Ketchum
CHARLESTON -- The West Virginia Supreme Court has unanimously ruled that a Massey Energy subsidiary can build a coal silo near a Raleigh County school.
In an opinion filed Tuesday, the court upheld a ruling in Kanawha Circuit Court that said Goals Coal Company's plans to build a second silo less than 300 feet away from Marsh Fork Elementary School.
There already was a silo planted 240 feet from the school.
A group called Coal River Mountain Watch had sought to stop the building of the second silo, saying it fell outside the area the coal company had a permit to mine in.
The group argued that a 2006 ruling by the state Department of Environmental Protection that said the location of the proposed silo was within the permit area was wrong.
The group said state law defines a permit area as only that which is shown on a map, and not by physical boundary markers.
The DEP had previously rejected the company's request to build the second silo in 2005 because of inconsistencies in the permit area maps that had been prepared over the years. Surface coal mining had gone on at the site since 1974.
Justice Menis Ketchum, in writing for the majority, said it is important to explain what the case is and is not about.
"This case involves the interpretation of several statutes," Ketchum wrote.
He added: "This case does not involve the public policy effects of (state and federal surface mining and reclamation acts). We are aware of the extensive public concern about appellee Goals Coal's decision to construct a second coal silo less than a football field's length from an elementary school.
"The DEP has determined it must allow the construction to occur in deference to statutory law. The wisdom or desirability of these decisions are outside the province of the judicial branch."
Ketchum said the court rejects Coal River Mountain Watch's "quixotic" argument that the very structure of the sentence in the state law -- that everything after a comma, including the language about site markers, is a non-restrictive clause.

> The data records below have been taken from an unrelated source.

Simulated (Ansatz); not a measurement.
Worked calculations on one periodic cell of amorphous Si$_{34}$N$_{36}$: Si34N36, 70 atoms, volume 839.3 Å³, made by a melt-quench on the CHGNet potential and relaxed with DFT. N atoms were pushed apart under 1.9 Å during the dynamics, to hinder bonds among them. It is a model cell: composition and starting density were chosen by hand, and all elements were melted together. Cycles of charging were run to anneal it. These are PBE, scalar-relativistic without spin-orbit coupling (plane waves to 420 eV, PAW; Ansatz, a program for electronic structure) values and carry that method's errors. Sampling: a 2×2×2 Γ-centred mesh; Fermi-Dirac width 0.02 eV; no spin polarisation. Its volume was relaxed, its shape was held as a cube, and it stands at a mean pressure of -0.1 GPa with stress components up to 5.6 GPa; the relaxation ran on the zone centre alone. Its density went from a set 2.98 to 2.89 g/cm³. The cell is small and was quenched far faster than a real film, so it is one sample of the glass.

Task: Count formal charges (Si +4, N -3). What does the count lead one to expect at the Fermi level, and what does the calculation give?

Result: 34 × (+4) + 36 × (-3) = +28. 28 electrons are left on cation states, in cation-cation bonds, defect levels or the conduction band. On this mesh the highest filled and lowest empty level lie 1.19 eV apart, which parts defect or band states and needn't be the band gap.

The language in the state law reads: "'[P]ermit area' means the area of land indicated on the approved map submitted by the operator with his application, which area of land ... shall be readily identifiable by appropriate markers on the site."
Ketchum wrote that a plain reading of the law shows that a permit area includes both the area shown on a map at the time of application and physical markers at the site.
Justice Brent Benjamin recused himself from hearing the case.